Happy New Year!

January 3, 2012 By Mac Stoddard

Happy New Year from the USGLC!  As the results from the Iowa Caucuses unfold tonight, check out our Candidates Corner to see where all the presidential hopefuls stand on foreign policy issues, and come back for constant updates.   And as the FY 2013 budget process begins, look to us to provide you with all the inside details you need on the International Affairs Budget.

Must Reads

Who’s In the News

Steering USAID – Mission possible, says Rajiv Shah (CNBC)

Hillary Clinton described him as a passionate visionary and experienced development expert. He has spent several years with the Gates Foundation before being thrown into the rough and tumble of Washington DC, and today is steering the US foreign aid programme through controversial and uncertain future.  He is the 60th administrator of the United States Agency for International Development or USAID and has overseen the US government’s response to the devastating 2010 earthquake in Haiti. He also spheres heads President Obama’s landmark ‘Feed the Future’ programme.
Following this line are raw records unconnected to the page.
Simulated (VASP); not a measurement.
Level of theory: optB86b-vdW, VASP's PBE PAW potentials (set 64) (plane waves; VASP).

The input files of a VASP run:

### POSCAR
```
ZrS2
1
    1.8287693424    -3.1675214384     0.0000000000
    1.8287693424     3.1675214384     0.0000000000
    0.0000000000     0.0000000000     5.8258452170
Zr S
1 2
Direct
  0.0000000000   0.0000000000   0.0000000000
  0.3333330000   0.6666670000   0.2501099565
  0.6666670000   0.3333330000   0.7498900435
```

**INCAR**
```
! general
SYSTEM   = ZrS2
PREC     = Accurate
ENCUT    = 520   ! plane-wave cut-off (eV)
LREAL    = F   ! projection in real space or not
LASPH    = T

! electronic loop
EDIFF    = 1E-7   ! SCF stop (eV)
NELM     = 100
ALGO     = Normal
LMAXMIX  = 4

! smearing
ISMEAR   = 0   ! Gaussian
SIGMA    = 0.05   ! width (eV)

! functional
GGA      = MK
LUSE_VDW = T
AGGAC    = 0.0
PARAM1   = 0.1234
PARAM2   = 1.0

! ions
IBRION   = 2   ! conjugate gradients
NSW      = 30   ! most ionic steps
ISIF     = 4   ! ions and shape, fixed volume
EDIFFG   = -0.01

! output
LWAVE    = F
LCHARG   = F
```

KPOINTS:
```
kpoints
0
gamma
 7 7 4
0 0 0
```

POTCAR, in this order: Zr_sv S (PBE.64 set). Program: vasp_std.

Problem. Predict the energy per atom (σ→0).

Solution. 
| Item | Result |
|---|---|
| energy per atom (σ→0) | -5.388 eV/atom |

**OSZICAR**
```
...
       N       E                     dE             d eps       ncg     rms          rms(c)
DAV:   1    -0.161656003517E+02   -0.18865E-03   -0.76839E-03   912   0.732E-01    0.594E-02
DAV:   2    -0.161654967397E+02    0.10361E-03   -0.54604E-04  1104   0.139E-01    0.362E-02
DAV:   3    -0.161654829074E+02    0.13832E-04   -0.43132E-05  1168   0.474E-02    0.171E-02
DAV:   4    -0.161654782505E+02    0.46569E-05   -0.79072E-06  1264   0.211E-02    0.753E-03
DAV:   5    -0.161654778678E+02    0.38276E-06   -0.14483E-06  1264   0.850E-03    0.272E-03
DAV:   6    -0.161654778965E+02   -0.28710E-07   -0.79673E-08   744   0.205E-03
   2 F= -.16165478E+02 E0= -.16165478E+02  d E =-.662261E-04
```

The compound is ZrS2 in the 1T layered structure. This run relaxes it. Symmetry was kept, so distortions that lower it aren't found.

Biden Gets China (Steve Clemons, The Atlantic)

A senior White House official has confirmed that Vice President Joe Biden will take the lead on the administration’s next phase China policy.  While the Departments of State and Treasury have held important functional roles in conducting the China-US Strategic and Economic Dialogue meetings, raising the bilateral status of US-China relations with ongoing meetings between two senior US Executive Branch officials with two of China’s most senior leaders, Vice Premier Li Keqiang and State Councillor Dai Bingguo, there has been a general sense that neither Timothy Geithner nor Hillary Clinton and her team were comprehensively driving US-China policy.

Smart Power

State Department and Pentagon creating joint office for funding emergency response (Josh Rogin, The Cable)

The Obama administration acted on that idea this year by proposing a $50 million starter fund in its fiscal 2012 budget request which it called the Global Security Contingency Fund (GSCF), meant for responding to “urgent and emergent challenges.” The idea is that approval to spend the money would require the approval of both secretaries, but the State Department would be more or less in charge.  “Secretary Gates called for pooled funding and this is the direct result of that and the first test of whether State and DOD can really work together on this kind of thing,” a senior State Department official said in an interview with The Cable. “This is really an example of how State and DOD, rather than engage in bureaucratic gamesmanship, have decided to work together to solve these problems.”

Politics/Foreign Policy

Paul’s Foreign Policy Is Truly Outside the Mainstream (Jamie Fly, National Review Online)

American administrations of both parties end up intervening in foreign conflicts and supporting our allies with overseas deployments because doing so is in our interest and because it embodies the values upon which our nation was founded.  If Paul and his fellow libertarians want to be viewed not as isolationists but as prudent noninterventionists, what are the instances in which they would use American military power? Paul often says that he supports a strong national defense, but who does Ron Paul think the American people need to be defended from?

Afghan Aid From State Faces More Restrictions Than Pentagon Aid (Emily Cadei, CQ)

Congress has strictly conditioned the money it is providing the State Department and the U.S. Agency for International Development for Afghanistan (USAID) in fiscal 2012 on the behavior of the Afghan government — including a demand for action to tamp down corruption and empower various sectors of society.  But that is only a fraction of the U.S. assistance going to Afghanistan. The billions more being funneled through the Department of Defense face no such conditions.

Panetta to Offer Strategy for Cutting Military Budget (Elisabeth Bumiller and Thom Shanker, New York Times)

Defense Secretary Leon E. Panetta is set this week to reveal his strategy that will guide the Pentagon in cutting hundreds of billions of dollars from its budget, and with it the Obama administration’s vision of the military that the United States needs to meet 21st-century threats, according to senior officials.